Auto clear versions of drafts archived and older than one year

For some reason I’d like to keep some archived drafts yet I only need the content, not the version history. It would be much better if you can provide an option that automatically clears all versions of any draft sits in archive category for over one year. Otherwise I have to clear versions manually one by one.

Quick question Why do you “have” to clear the version history at all?

I use drafts daily but I almost never go into the versions. The few times I do… I’m glad they are there because it means i botched something. Why would you want to get rid of that?

To save space in iCloud storage.

I use Drafts for journal and task management and have written a bunch of actions and scripts for that. Basically I create a draft each day and edit it frequently in one day, and usually end up with more than 100 versions at the end of the day, sometimes over 200 versions. The journal gets archived when the next day come and I only need the final version of it after that. Also I don’t trash old journals as I may need to search for something in the past.

One day I found out my iCloud space is not enough and Drafts eats up most of it. And I bought more iCloud space (5G → 50G) and pay for that every month. Drafts took 3.5G space earlier this year and now 10.5G and I’m conerned for its rapid growth. I assume that deleting 100+ versions could significantly reduce the space a draft takes. (correct me if I’m wrong about this)

Here are some screenshots of my iCloud storage and draft versions.




I’m convinced you need to purge your versions if that’s how much space you’re using for plain text.

Each draft has an option to clear versions, but manually doing that at scale is going to be painful.

Just an idea, but if @agiletortoise could expose a scripting function to do the same clearing, that would be a simple script you could run in batch against any set of Drafts. You could write an action script to do it specifically against older archived drafts too as per your request; it would just be a manual trigger rather than automatic.

Exactly. Totally agree with you. Hope this feature comes soon. :slight_smile:

If Drafts is using that much of your space, it’s probably not just your draft data and versions. They really don’t take much space.

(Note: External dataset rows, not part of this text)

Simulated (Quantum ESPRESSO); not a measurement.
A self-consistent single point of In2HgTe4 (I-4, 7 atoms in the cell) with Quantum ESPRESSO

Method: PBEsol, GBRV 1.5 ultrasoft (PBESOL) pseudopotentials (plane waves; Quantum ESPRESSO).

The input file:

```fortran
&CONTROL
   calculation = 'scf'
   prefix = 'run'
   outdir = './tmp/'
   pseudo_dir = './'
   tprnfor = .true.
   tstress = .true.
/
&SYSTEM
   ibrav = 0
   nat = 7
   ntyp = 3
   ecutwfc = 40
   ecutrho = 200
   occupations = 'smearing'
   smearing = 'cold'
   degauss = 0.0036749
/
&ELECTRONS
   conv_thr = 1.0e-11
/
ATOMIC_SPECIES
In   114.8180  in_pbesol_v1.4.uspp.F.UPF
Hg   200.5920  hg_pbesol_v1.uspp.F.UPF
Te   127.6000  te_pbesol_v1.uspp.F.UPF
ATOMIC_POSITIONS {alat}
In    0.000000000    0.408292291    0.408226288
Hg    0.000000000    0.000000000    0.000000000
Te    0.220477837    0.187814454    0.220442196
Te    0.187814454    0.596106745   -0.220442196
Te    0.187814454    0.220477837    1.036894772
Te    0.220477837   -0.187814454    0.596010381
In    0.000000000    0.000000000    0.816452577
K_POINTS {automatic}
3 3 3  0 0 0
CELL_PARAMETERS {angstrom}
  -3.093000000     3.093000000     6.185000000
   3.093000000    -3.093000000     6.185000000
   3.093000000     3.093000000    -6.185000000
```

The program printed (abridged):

Do you have automatic backups enabled? You might just need to clear out your old backups in iCloud Drive/Drafts/Backups. Anything stored in that folder counts in the iCloud data numbers.

No. I just checked and backup is not enabled. I don’t have any backups actually. I also checked iCloud Drive and no folder named “Backups” exists.

Is there any additional information I can provide to help tracking this issue?

I wonder if running a backup might actually be useful to get some insight?

The backup files are JSON and look to contain only the latest version of a draft. But, if you could estimate the average number of revisions then you could determine what size a backup file that theoretically included multiple revisions would be. i.e. your entire set of Drafts in an uncompressed format; I’m assuming that the actual Drafts draft storage in iCloud Drive might take advantage of some compression, so this figure gives you the worst-case scenario.

For example:
If you estimated 150 versions on average for a draft, that would mean your backup file would be about 70 MB if you were going to reach the 10.5 GB mark.
Assuming large drafts coming in at 0.05 MB (my average is a little over 0.01) that would come out at about 1,400 large drafts each having 150 versions and being stored with no compression.

If that backup and scale-up isn’t anywhere close to the 10.5 GB of data, then it would suggest that there’s something more at work here than versions.

Here’s a couple of utility actions that might help you clean up your drafts list if you want to save space:

They both scan for drafts and generate a new draft with links to the ones found matching the criteria (they prompt for exactly what to look for).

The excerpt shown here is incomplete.